So much of our experience of technology can feel a bit like being haunted. It starts like any good ghost story with the just mildly unsettling; things aren't were you left them or seem to have moved on their own within our devices. Its a creepy feeling that leaves you unsure about what to believe. Our understanding of how much of technology works is so limited that when it starts to behave out of the ordinary we have no explanation. This is when we start to make very peculiar judgement's; "why did you do that" we plead, as if some hidden force was at work.
For some these feelings of being haunted by our technology can develop into full blown apparitions; keen gamers frequently experience Game transfer Phenomena where they literally see images of their game play in the real world, an involuntary augmented reality. While the hallucinations aren't necessarily distressing in themselves the experiences can leave individuals questioning their sanity.
The coming internet of things will bring problems of its own; smart locks that mysteriously open by themselves for example as if under the influence of some poltergeist. Aleks herself has had the experience of digital 'gas lighting' (a term drawn from an Ingrid Bergman movie of a woman being driven mad by husband) when her partner logged on to their home automation system remotely and started to mess with the lights while Aleks was home alone. As one commentator puts it in a reworking of the old Arthur C. Clarke quote "any sufficiently advanced hacking is indistinguishable from haunting."
And as our devices and appliances increasingly start talking to each other bypassing us altogether who's to say we, like Nicole Kidman's character in The Others, haven't become the ghost in the machine.
Producer: Peter McManus.
Leigh is a London-based composer / producer / sound designer with a keen interest in music technology. His experience in horror sound design has led me to work on Hollywood trailers and feature films, and I’ve created Halloween soundtracks for everything from wax-work museums to haunted mazes.
He shares some of his most unnerving sound design with us, and shares the secret to creating a good haunting with technology.
He’s created thousands of sound effects and capture nature sounds, available for people to listen to at www.calmsound.com
Dr. Angelica Ortiz de Gortari
Dr. Angelica B. Ortiz de Gortari is a psychologist researcher at the The Center for the Science of Learning & Technology (SLATE) at the University of Bergen. She did her PhD on Game Transfer Phenomena (GTP) at Nottingham Trent University and soon she will start her postdoc fellowship for continuing investigating about Game Transfer Phenomena (GTP) founded by Marie Curie COFUND at the University of Liège at the Psychology and Neuroscience of Cognition Research Unit.
She shares her expertise in GTP, which examines the transfer of experiences from the virtual to the real world manifesting as altered sensorial perceptions, spontaneous thoughts and involuntary behaviours.
Tobias Revell is an artist and designer. Spanning different media and genres, his work addresses failed utopias, rogue actors, unexplained phenomena, and the idea of technology as territory. Tobias is Senior Lecturer in Critical and Digital Design at the London College of Communication, UAL. He is a co-founder of research consultancy Strange Telemetry and one-half of research project Haunted Machines.
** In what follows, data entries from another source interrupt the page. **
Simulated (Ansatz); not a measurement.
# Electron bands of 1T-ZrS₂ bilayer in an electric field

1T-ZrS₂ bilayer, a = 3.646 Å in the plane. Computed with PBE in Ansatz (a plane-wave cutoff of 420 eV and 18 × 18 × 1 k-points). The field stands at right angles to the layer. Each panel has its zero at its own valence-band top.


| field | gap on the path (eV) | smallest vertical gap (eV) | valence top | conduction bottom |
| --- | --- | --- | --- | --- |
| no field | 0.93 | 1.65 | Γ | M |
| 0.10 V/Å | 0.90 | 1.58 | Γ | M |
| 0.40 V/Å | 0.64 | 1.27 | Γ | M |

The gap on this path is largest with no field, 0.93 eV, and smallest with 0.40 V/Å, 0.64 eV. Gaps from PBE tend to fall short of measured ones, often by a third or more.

He explains the essence of a good haunting, and whether or not our tech is haunting us, or we are the ghosts in the machine.
Professor Jeffrey Sconce is a professor and cultural historian of media and film. He is an associate professor in the Screen Cultures program at Northwestern University and the Author of ‘Haunted Media: Electronic Presence from Telegraphy to Television’.
He explains the how technology and haunting became intertwined in our culture, moving from the wonderful promises of the first ‘spiritual telegraph’ to a more malevolent spirit lurking within our gadgetry.